President Jacques Chirac earned the admiration of all who opposed President Bush’s invasion of Iraq by taking a prominent role in the campaign to stop it from happening. But there are times when his decisions evoke less than admiration. That happened this week at the NATO Istanbul meeting when he berated the US president for publicly encouraging the European Union to speed up the inclusion of Turkey within its ranks. Chirac sought to tell him that it was not his business whom the EU should accept as a member state. What Bush thought of Chirac’s comments was demonstrated clearly when he took the opportunity the following day to repeat his call, in even clearer terms to an audience of Turkish students.
Chirac may have thought that he had been given another “unmissable” opportunity to tweak the US president’s nose, which he believes will go down well with the electorate back in France. However, he clearly overlooked that his negative comments on Turkish EU membership were being delivered while he himself was a guest of the Turkish people. Besides, Bush made his comments as part of an observation on the positive message that Turkish accession to the EU would give to the Islamic world, demonstrating that “Europe is not the exclusive club of a single religion, and it would expose the ‘clash of civilizations’ as a passing myth of history.”
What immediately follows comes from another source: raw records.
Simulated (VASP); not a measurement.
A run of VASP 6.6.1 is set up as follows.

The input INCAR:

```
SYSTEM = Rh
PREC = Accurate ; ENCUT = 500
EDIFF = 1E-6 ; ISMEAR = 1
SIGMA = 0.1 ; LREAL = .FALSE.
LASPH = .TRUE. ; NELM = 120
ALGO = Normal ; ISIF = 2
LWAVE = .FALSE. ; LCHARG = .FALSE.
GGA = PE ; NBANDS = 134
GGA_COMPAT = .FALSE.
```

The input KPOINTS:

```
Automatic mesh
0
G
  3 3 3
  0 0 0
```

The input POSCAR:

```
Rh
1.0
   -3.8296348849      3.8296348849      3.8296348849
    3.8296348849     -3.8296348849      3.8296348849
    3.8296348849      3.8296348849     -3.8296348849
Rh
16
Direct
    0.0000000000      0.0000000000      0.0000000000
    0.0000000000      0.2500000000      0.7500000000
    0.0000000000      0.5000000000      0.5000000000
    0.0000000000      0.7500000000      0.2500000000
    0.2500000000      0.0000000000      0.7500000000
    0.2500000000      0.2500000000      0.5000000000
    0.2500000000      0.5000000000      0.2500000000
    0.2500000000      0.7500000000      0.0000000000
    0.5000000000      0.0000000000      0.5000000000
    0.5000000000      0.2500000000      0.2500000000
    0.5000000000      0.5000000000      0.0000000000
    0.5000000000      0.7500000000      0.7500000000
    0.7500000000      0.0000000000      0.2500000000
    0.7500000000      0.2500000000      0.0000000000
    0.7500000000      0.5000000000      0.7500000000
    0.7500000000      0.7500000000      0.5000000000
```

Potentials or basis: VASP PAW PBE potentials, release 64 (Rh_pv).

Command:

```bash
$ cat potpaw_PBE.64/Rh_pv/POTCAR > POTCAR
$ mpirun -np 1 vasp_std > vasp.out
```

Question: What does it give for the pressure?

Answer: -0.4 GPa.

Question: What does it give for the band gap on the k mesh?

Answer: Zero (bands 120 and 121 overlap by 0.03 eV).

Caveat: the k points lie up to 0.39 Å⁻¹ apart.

In seizing the opportunity to take another shot at the Americans, Chirac has reminded observers of the increasingly racist tendency of his government. Some pundits have argued that Chirac’s UMP party was seeking to head off the virulently racist National Front of Jean-Marie Le Pen by toughening the government’s stance on the country’s ethnic minorities, namely Muslims, since France has the largest Muslim population in Europe. Some feel that the rationale could be even less worthy. Chirac is mired in financial scandal. His close associate and former premier, Alain Juppe was found guilty in February of corruption. Lawyers believe that Chirac himself may have to answer charges of corruption when he leaves office and loses his immunity as president. He may be calculating that is he can raise his stock high enough with the electorate, by playing on their worst prejudices to force the permanent abandonment of any future legal action against him.
If Chirac’s opposition to American policy in Iraq, his limitation of the rights of France’s Muslim minority and his objection to Turkey in the EU because it is a country of 70 million Muslims, are all founded purely on the opportunity they have given him to boost his domestic standing, France’s record in the Middle East is seriously compromised.
Even the Greeks, Turkey’s historic enemy, accept the virtue of Turkish accession to the EU. But Chirac does not. France and Turkey are both members of NATO whose fundamental role remains the protection of Europe. Presumably Chirac believes that Turkish men can die in the defense of European and French interests but do not however merit consideration as EU citizens.